Listen, you begin, to a friend. The love has spun into a glistening equation of spheres you can’t understand. You smile and cry in pain. You are both kadosh beyond human expression.

In simple language, this is what the parasha Emor is about. And not only about. It’s that fire of pain and love, the engraving between our eyes and on our hearts. God often tells Moses to say. Here, emphasized by its form, the verb emor….. v’amarta takes on an urgency that moves beyond translation. It propels us not only into a feeling of timelessness with the imperfect tense but intimacy with the 2nd person (you). Timelessness, urgency and intimacy, when superimposed, become the mirror of eternal reflection.

Let’s focus on intimacy.

As we travel through the parasha we experience a build-up of the use of you starting from line 21-8 ( V’kidashto ki et lechem elohecha. Hu makriv kadosh ki kadosh ani adonai m’kadishchem. You must keep him holy since he presents the food offering to your God. He must be holy since I am your God-I am holy and I am making you holy.) The 2nd person is first masculine, then feminine then plural. Until now we’ve only been referring to him. Why the sudden you?

Perhaps so you can learn something. Perhaps so you can be shown the path to evolution while the kohen is commanded to serve (Rashi). Perhaps so you can follow the kohen (real or not) experience him and reflect his soul-mirror. But who is you? The reference can be linked to just about anyone in Torah: Moses, the kohanim, the sons of the kohanim, the Israelites as a whole or separately (male and female), the reader (us) and even (not to take this too far) those beyond-human forms, all beings who reflect the kadosh of God. In short, you are a reflection of the words, the lines, chapter and book patterns, man to man, man to God. This pattern and creation of you culminate in the v’ahavta (Devarim 6:5) where we are striving through our actions to cause others to love the name of heaven (Abaye). You becomes clear. You becomes love in its cleanest manifestation.
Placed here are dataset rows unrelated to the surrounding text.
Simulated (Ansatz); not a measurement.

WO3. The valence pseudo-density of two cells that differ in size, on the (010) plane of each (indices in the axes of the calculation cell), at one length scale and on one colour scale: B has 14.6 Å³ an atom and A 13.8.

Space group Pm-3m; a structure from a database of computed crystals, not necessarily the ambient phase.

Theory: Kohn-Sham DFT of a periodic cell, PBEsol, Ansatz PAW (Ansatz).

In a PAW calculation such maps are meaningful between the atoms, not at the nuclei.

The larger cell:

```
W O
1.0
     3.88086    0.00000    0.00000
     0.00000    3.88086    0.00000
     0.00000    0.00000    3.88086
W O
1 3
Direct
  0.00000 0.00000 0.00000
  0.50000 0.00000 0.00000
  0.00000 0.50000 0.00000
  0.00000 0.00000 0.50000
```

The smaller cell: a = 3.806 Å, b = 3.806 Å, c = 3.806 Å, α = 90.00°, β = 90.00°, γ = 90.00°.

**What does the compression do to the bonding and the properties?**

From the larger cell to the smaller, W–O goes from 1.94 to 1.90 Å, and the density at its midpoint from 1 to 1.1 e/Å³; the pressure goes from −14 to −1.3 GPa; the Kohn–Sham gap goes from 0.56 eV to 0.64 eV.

Getting back to Emor, the poetic volley of 2nd person not only continues, it is entrancing. It escalates during the commandments regarding the holy days (which revitalize the ideas upon which our lives and goals are based…Horeb 2:3) focuses on our ancestry with the ner tamid (24:5) and disappears with the blasphemer. There, we can almost see the Israelites throwing shards of mirror to destroy not a being but the seeds of tamay. We don’t see you here. This is a reflection we want to keep out, push out, as we do with the dead, as we do with the dark consequences of past activity deadly to our body and soul (Horeb 2:3)

This idea of reflecting-out brings us to a punitive law that is not punitive at all, but God’s further quest for kadosh. Rev Papa (of Exodus 21:22-25) says that these lines refer to healing. Whether this applies to Leviticus (24:13-28) or not we see that the lack of 2nd person until the end of this section causes the use of it to become exponential in emphasis. We see that there is struggle. Evolution and reflection can hurt and that’s what this is really about. It can hurt a lot. That’s because kadosh cannot, by its very definition, find the reciprocal on this earth. It’s impossible. We can yearn and yearn. But true kadosh defies all thing-ness. Physical satisfaction of kadosh or retribution for errs of kadosh is impossible. Though try we must.

In the end, the use of you clinches the most sacred writing and carries us from destructive yearnings to a reflection- kiss. Imagine if we take two mirrors and place them on each other. They are still distinct and separate (22:2) but the distance is gone, the dead reflected-out, our healing the likeness of the infinite expansion to which we aspire.

That moment we are all kohens, and more. We have grown beyond kohanim to the one you. That moment, we feel the pain of expansion, the love of Torah, the fact that even the most questionable commandments revolve around love, that there is not any space in interpretation for vengeance, reciprocation, blindness, ignorance, weakness, or the act of ostracizing others. But this doesn’t mean that reflection is easy. As it says in Tehillan… Of you my heart has said, Seek My Face, Your Face Hashem, I seek.

So, may we seek the face of Hashem, the clean mirror. May we know that the pain of love is kadosh, that evolution can hurt, and that’s all right. May our hearts reflect our eyes reflect our lips reflect us all as one. May we help others who fear being part of the eternal you. May we carefully reflect-out the dead and deadly actions . And may we be brave and show our love, our you-ness, with compassion, strength, guidance, kind words, a kind touch and the soft glow of eternal reflection in the eyes of God.